Through the Ombetja Yehinga Organisation (OYO), Philippe Talavera has worked on several thought-provoking film and theatre productions which deal with social issues like rape, child marriage, HIV/AIDS and poverty.
Some of his films include Pap and Milk (2016), the mini-series My Best Interest (2012-14), Kukuri (2018), Salute (2018) and Kapana (2020). Kapana, a story about same-sex relationships in Namibia, recently scooped the runner-up title at Atlanta’s Out-on-Film festival as Best International Film. The film is also selected to screen at the Reelout Queer Film + Video Festival in Canada early next year with more screenings lined up at Ster Kinekor, Grove Mall this year.
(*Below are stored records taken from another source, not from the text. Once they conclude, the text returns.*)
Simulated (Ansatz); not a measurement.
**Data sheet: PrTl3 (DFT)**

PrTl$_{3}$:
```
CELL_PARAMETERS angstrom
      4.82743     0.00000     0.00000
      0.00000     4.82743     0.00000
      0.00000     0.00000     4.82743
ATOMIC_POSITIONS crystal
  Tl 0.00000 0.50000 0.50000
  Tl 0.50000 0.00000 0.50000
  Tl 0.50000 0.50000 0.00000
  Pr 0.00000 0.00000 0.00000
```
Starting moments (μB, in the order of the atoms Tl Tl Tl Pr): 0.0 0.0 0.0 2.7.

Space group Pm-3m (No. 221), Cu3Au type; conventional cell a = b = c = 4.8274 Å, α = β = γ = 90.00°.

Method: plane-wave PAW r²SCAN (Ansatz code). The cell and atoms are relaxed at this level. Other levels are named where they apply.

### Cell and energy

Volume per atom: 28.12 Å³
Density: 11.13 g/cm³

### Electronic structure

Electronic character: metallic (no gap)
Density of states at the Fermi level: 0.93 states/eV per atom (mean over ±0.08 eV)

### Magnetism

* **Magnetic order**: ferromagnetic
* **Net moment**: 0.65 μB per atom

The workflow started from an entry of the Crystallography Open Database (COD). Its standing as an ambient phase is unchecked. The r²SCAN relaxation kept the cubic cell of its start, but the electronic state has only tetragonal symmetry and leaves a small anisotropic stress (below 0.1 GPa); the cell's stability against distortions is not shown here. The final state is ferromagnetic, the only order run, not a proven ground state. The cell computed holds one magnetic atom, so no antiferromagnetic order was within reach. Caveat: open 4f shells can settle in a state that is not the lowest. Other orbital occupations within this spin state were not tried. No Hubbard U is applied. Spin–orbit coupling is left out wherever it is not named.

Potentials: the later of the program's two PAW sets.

NamibInsider! reached out to Talavera to take us through his process of weaving a social message in the fabric of storytelling and the challenges everyone involved goes through.
First let’s talk OYO. My first encounter with OYO was when I was in High School and back then OYO mostly used dance and theatre/drama performances to disseminate it’s socially engaged messages. Now you have been using film as well to tell stories.
I come from the theatre and dance side, so I prefer live performances. Unfortunately, we live performances we cannot tour so many schools or communities. Touring a life performance is very expensive. We therefore added one tool to our packages: the videos. While videos are more expensive to make, once done they are easy to share. Videos allow us to reach a wider audience.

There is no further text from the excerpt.